Renewable Energy is Good for Your Health

Regions could save $5.7 million-$210 million per year by replacing coal-fired power with renewable energy or energy efficiency measures

3 min read
A city skyline with imaginary wind turbines just off shore.
Photo: Thomas Jackson/Getty Images

Renewable energy projects and energy efficiency measures—particularly those that replace coal-fired power plants—will not only decrease carbon emissions but may also have major health implications worth millions of dollars, according to researchers at Harvard University.

Public health experts evaluated the impact of four different renewable energy or energy efficiency installations in six locations in the mid-Atlantic and Great Lakes regions and came up with a model to simulate and compare the climate and health benefits of each of the 24 scenarios. Depending on the site and installation, they found that benefits ranged from US $5.7 million to $210 million per year.

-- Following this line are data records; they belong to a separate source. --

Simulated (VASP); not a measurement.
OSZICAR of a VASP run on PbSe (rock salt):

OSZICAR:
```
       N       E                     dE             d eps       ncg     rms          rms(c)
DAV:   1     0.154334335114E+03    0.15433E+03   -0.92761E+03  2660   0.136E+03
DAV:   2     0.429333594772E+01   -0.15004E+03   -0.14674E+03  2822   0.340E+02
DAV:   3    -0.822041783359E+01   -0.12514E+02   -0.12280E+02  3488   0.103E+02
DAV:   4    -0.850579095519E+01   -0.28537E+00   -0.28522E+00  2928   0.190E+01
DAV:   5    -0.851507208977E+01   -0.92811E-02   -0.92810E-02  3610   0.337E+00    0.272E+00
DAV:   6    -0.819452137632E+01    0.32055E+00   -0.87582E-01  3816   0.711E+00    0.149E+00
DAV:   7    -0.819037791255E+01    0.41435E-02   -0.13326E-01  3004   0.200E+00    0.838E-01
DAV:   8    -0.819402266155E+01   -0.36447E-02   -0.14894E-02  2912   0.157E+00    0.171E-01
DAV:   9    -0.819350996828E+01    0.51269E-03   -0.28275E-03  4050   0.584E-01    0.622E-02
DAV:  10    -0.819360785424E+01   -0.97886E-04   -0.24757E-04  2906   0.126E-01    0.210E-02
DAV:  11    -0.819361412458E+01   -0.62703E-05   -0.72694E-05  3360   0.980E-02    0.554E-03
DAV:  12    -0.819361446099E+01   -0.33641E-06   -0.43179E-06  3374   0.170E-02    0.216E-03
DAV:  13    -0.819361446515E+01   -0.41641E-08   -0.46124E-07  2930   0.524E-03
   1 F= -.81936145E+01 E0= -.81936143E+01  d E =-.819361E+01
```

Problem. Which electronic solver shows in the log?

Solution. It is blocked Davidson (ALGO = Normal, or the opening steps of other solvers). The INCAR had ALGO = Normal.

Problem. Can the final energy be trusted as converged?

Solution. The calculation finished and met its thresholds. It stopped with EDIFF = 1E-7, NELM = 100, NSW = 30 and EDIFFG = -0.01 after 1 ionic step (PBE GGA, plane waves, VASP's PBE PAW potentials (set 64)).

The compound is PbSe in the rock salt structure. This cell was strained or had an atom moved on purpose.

While renewable energy and energy efficiency policies are not typically evaluated for their impacts to public health, other studies have also suggested that reducing air pollution from burning fossil fuels could save lives. A 2013 study by researchers at MIT found that in the United States, air pollution accounts for approximately 200,000 premature deaths per year, with electricity generation contributing to 52,000 of those deaths.

The biggest benefits were seen in Chicago and Cincinnati, which would save $210 million per year

Jonathan Buonocore, lead author of today’s Nature Climate Change study and program leader for climate, energy, and health at Harvard’s School of Public Health says that “how much coal is being displaced, and how many people live downwind of that coal plant” are the main drivers in how much benefit can be realized from renewable energy or efficiency measures.

The model, which the researchers have dubbed Environmental Policy Simulation Tool for Electrical grid Interventions, or EPSTEIN, could be used to make policy decisions about where renewable energy installations should be located in order to maximize their benefits.

The researchers evaluated locations in Chicago, Cincinnati, eastern Pennsylvania, northern Ohio, southern New Jersey, and Virginia, which obtain the majority of their electricity from a mix of coal and natural gas.

For each location, they looked at the impacts of installing either a 500 MW solar plant or a 500 MW wind energy facility, or incorporating one of two energy efficiency measures: 500 MW of peak demand-side management (DSM), which includes tactics like turning down the lights or air conditioning at times of peak demand; or 150 MW of baseload demand-side management, which includes electricity saving measures that are active all the time. (The researchers calculated that a 150 MW capacity for baseload DSM would save an equivalent amount energy as 500 MW of peak DSM over the course of a year.)

Next, they evaluated the impact each of the four projects would have on electricity generation and savings; constraints to the local grid; emissions of sulfur dioxide, nitrogen oxide, and carbon dioxide; and the number of people affected by the changes in emissions.

The “different installations, whether renewable energy or energy efficiency, have substantial benefits in terms of climate mitigation and health,” Buonocore says. However, there were differences in the scale of those benefits.

For instance, because solar and peak DSM tend to operate during the day, when energy demands are at their highest, they tended to displace natural gas, rather than coal. By contrast, wind and baseload DSM can both operate at off-peak times and displace more coal-generated electricity.

The biggest total benefits were seen in Chicago and Cincinnati with wind installations. The model predicted both cities would realize $210 million per year in benefits. The cities would see health benefits, because their populations would no longer be exposed to sulfur dioxide and nitric oxide pollution.

By contrast, there were fewer benefits in eastern Pennsylvania which has a sparser population and is predominantly powered by natural gas. Implementing a peak DSM strategy there could even induce an increase in coal-fired electricity, the researchers found.

Buonocore notes however, that the model did not take into account a number of other factors related to the different energy sources’ total life cycles. “The study only looks at displaced emissions and doesn’t include impacts from mountain top removal mining, hydraulic fracturing, or the disposal of coal ash,” he says, although those are impacts he would like to evaluate in future studies.

The case for renewable energy is often framed solely in terms of benefits to the climate, which people typically view as happening “a long time from now” and so don’t feel a personal connection to them, Buonocore says. But, the interesting thing about the health benefits, he says is that the “impacts will happen very soon and in the same region where the measures are taken.”